Last week, I was talking with a group of friends who provide much of the inspiration for my writing. Truth be known, they provide a great deal of inspiration for how I live. We were discussing a video series called “Habits” by Marcus Goodloe, in which he extols the benefits of creating good habits by making those habits a source of fun. He goes on to talk about serotonin and dopamine in our brains — chemicals that make us feel good when we accomplish something — and how we can harness them to help develop healthy habits.

From that basic framework, our conversation vectored into the topic of creating a work atmosphere where employees share “fun” activities that foster teamwork while enhancing performance through a positive outlook. Now, if you’re an old sourpuss like me, a conversation like that reminds you of a job you once had (or may still be stuck in) with absolutely no upside. In fact, your daily commute to work feels like a descent from the emotional comfort of homelife to the depression of a Hellish work dungeon.

You would expect my advice to anyone in that situation would be to start looking for a new job. Not so fast.

Admittedly, extracting ourselves from negative situations is an admirable goal but what if it’s not viable? What if we don’t have the skillset or financial freedom to make that move? That got me to thinking about a friend of mine — Scott Harper. Scott is an accomplished photographer and videographer. In fact, he took the photo above. As part of Scott’s previous job on a church staff, he went on multiple missionary trips to some of the crappiest places on Earth.

Here’s the problem. Scott brought back photos of smiling kids — kids who had nothing and were facing a future of being stuck in those dismal circumstances. They had no way out, so what did they have to smile about? Were they just too ignorant to know how bad their lives were? What if you sat those kids down and showed them how good life is for kids in the developed world? Would that sap the happiness out of their hearts and wipe those smiles off their faces?

Joy vs Happiness
My contention is that the smiles on those faces don’t derive from happiness. They’re a byproduct of joy. “Happiness” comes from circumstances and things — like beating our spouses at monopoly or receiving rave reviews of our Facebook post showing what we ate for dinner — and it’s nothing more than transitory gratification. It temporarily pumps up those affirming chemicals in our brains, but stubbing our toe or receiving this month’s utility bill immediately robs us of those same chemicals.

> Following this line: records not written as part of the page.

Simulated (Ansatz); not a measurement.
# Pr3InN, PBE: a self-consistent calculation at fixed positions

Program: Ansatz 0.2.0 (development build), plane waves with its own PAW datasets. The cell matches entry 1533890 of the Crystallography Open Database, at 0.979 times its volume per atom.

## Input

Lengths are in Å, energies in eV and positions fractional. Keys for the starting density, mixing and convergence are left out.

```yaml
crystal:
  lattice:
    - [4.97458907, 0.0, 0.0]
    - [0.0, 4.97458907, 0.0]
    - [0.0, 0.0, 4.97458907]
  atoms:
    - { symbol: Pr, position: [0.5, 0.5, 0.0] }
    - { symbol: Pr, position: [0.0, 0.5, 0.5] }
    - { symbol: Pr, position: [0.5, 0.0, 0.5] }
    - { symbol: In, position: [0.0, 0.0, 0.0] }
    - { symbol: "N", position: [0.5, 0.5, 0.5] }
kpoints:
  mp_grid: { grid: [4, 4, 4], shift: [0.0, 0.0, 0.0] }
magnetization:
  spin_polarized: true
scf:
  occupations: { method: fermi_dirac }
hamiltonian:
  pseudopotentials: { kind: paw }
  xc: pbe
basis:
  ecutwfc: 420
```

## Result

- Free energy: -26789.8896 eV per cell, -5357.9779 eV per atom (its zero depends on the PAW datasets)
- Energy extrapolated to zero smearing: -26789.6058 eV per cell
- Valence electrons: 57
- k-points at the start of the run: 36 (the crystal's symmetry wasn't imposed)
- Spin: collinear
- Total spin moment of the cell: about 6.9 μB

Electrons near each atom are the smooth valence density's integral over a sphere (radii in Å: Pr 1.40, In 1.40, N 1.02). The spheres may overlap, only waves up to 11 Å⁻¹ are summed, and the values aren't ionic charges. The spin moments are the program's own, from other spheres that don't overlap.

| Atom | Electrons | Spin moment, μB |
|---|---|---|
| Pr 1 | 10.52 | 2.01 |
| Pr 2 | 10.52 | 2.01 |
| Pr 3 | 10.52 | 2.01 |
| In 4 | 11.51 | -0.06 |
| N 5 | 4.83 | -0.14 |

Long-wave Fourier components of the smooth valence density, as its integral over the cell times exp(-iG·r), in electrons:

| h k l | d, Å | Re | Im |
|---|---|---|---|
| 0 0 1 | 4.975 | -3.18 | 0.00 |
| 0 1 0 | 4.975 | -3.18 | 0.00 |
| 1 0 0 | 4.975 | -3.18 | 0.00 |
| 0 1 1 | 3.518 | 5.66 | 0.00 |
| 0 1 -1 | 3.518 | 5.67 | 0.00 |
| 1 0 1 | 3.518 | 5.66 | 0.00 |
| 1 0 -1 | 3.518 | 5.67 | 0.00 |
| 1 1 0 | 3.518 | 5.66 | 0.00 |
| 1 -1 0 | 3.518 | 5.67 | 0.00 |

Joy, on the other hand, is a long-lasting perspective that comes from understanding that there is meaning beyond our circumstances. The question is how the heck those poverty-stricken kids in Africa can be experiencing joy in the midst of the most broken, chaotic living circumstances on the planet.

The Secret of Joy
In “The Power of the Other”, one of Dr. Henry Cloud’s most insightful books, he describes the four types of relationships we all have. First is disconnected — living a solitary life even when we are surrounded by people. Second is the bad connection — one where we’re seeking approval in a relationship with someone who will never give it. Third is false connection — someone who always blows smoke up our knickers and makes us feel good but doesn’t really care.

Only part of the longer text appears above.